McLaren didn’t disappoint with their much anticipated aerodynamic update to the Renault-powered MCL33. With updates all around the car, the most intriguing changes were done at the front, where an entirely new and unique nose cone has debuted on the car when it was sent to scrutineering on Thursday afternoon.
McLaren was clearly inspired by solutions seen elsewhere, with the team now implementing an open thumb nose, akin to Red Bull Racing’s solution to reduce drag created by the tip of the nose. However, the new nose features another two apertures, left and right of this opened tip. Combined, they make sure the nose complies with regulatory requirements to have a low tip of the nose, while the width of the three apertures combined enables the team to move the front wing supports further apart from each other.
The structure that sits downstream of the three apertures is complex, but generally speaking, it is the central thumb that forms the tip of the structural section of the nose, which is shape-wise similar to the previous design, albeit a lot narrower. It widens up just ahead of the front bulkhead connection, making it similar to Mercedes’ solution, albeit with a shorter nose. Just like on the Mercedes, this exposes the upper front wishbones more to free airflow, enabling these to have an increased aerodynamic effect.
The outer two inlets at the tip of the nose cone are part of an aerodynamic shape that incorporates the front wing supports. The leading edge of that section shows how much McLaren wants airflow underneath the nose, in between the front wing pillars. To control this flow, the aerodynamicists have also added a cape-like structure – thankfully all painted in orange – that mildly slopes downward. Clearly there to control airflow structures downstream, the design is similar to Mercedes’ solution. The layout introduced by McLaren though makes the cape an integrated part of the nose, whereas it seems more of an add-on for the Mercedes.

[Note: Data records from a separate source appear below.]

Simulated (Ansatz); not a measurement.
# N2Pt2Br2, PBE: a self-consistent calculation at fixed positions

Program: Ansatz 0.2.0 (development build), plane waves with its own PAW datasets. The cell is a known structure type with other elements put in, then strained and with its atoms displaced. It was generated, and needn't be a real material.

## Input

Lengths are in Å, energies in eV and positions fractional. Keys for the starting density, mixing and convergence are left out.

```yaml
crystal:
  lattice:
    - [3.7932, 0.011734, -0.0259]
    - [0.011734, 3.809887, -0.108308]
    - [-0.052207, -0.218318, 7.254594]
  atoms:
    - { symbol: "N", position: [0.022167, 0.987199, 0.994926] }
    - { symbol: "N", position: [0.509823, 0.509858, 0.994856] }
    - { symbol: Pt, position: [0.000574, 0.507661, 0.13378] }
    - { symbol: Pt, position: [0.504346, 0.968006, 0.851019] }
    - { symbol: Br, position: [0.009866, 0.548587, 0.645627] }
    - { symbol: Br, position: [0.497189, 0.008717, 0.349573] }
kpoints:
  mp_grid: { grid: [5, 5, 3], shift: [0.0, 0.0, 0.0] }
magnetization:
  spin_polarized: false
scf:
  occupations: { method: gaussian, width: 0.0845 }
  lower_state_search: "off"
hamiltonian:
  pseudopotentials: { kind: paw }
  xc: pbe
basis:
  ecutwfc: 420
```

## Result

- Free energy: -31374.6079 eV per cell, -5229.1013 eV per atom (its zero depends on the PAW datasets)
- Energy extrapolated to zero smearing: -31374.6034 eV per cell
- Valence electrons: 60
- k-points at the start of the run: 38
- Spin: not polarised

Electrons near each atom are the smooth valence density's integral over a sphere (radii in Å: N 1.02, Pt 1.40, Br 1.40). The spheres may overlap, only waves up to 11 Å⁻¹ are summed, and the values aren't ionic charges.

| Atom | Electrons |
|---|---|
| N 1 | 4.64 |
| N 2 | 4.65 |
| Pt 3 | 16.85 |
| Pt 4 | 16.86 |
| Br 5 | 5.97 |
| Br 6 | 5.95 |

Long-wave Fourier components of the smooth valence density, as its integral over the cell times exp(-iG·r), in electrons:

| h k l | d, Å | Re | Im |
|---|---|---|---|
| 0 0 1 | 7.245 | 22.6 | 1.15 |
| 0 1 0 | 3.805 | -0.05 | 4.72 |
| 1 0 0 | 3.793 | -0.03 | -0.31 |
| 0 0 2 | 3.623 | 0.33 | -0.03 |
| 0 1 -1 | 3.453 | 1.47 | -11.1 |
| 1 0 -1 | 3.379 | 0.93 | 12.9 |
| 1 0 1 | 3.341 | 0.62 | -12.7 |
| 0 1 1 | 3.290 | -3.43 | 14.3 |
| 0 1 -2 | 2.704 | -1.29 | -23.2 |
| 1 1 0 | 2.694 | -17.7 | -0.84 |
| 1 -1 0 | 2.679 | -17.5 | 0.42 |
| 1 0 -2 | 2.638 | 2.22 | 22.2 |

All these changes combined are no doubt interesting, but McLaren have also added fairings along the shoulders of the nose. This is entirely new, and seems to be designed for helping the airflow the is shed off the top of the nose to stay attached to the side surfaces of the nose cone. This flow happens on each design of nose cone, as air flows around the edges due to the lower pressure existing underneath the nose cone. It is believed these fairings can help stability under yaw.
Furthermore, it should be noted that it looks like the airflow from the three openings is exited centrally, underneath the nose cone. An S-duct appears to be missing still, but apertures on the underside of the tub may still hint an introduction of such device later on.
No doubt, McLaren has some airflow verification work to do, but the real question is whether all this will be better than the updates that other teams are bringing.